Wednesday, June 24, 2009

Added GME

I bought GME on Monday, per the mechanical portfolio and then added more on Tuesday when it dropped sharply early in the day. I also added to my positions on Tuesday to UEPS, CMED, VM and UTA it what today was an extremely timely move. At the same time, I moved RNR-C and ENH-A out of my MFI portfolio to try and move to a more traditional MFI portfolio.

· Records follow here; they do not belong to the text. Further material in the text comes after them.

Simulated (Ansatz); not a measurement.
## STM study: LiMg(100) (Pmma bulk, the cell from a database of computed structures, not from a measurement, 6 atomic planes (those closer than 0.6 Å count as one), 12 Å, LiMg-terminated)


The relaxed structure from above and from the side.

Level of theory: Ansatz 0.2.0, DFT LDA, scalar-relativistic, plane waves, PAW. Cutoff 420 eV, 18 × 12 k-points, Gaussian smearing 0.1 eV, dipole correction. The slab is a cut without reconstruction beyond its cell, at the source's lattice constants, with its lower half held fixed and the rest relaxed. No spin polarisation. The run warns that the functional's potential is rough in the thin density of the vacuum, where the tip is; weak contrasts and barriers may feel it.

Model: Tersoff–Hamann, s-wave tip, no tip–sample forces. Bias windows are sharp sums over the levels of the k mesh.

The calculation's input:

My stock contest in down to just a week left. It looks like JeffC will win. I list the standings below:

Row Labels Average of Pct Change
JeffC -1.9%
MFI >100m -11.7%
Wynona -12.7%
MarshG -14.6%
JohnB -18.2%
JuanC -20.5%
Newest -21.4%
PeterC -21.6%
Sideview -24.8%
GlennR -25.3%
TonyB -26.1%
RichardP -27.0%
Russell Value -27.3%
Ken -27.6%
S&P 500 -28.0%
SteveH -29.6%
Devolution_9 -29.8%
Al -31.0%
AlexG -31.3%
Roberts1001 -31.5%
FortyDown -31.7%
MFI>2b -31.9%
TimK -32.8%
EdwardU -34.9%
Impossibled -39.1%
Eric -39.1%
SteveB -45.1%
Grand Total -26.5%

The eye-catching item is that the simple top 25 list of 100m and greater did better than all but one portfolio. And it beat the S&P by 17 points. It also beat the Magic Diligence portfolio (as of July 1st last year and held for a year) by 11 points. What does this suggest? JG said it in his book that picking your own stocks is like running through a dynamite factory with a lit match. You might make it out, but it still isn't a good idea. I would suggest we all have our vision of what is a good stock, straight out of Finance 101 and we are biased towards picking those stocks in these sorts of contests and stay away from what turned out to be the big winners:

TPX +58% (mattresses in a recession?)
ICFI + 56% (they were in the news in a bad way almost daily with handling of Katrina victims)
BVF + 49% (poster child company for egregious management behavior)
CAST +57%
CPSI +120%
USMO +97% (pagers in today's economy???)

That is a reason I am going to lean more on the mechanical approach. Funny, I did look today at the official MFI website where they will now manage your money for you. I thought it'd be like a mutual fund. But literally you have two choices: (1) you give them money and they select stocks for you per the rules or (2) you give them money but then direct them how to buy and sell stocks.

I am not sure how (2) is different from doing it yourself in a Fidleity account? The annual cost (for either plan) is 1% of your assets. I suppose if you have $25,000 with them, that is pretty good... $250 a year. But if you have $500,000 with them, you'd be paying $5,000 a year for exactly the same service... so I only think their cost structure makes sense for small investors. I know I trade more than I should, but $5,000 a year would be hard to spend a year at $8 a trade at Fidelity. Also they charge the same whether they give you advice or not. Weird.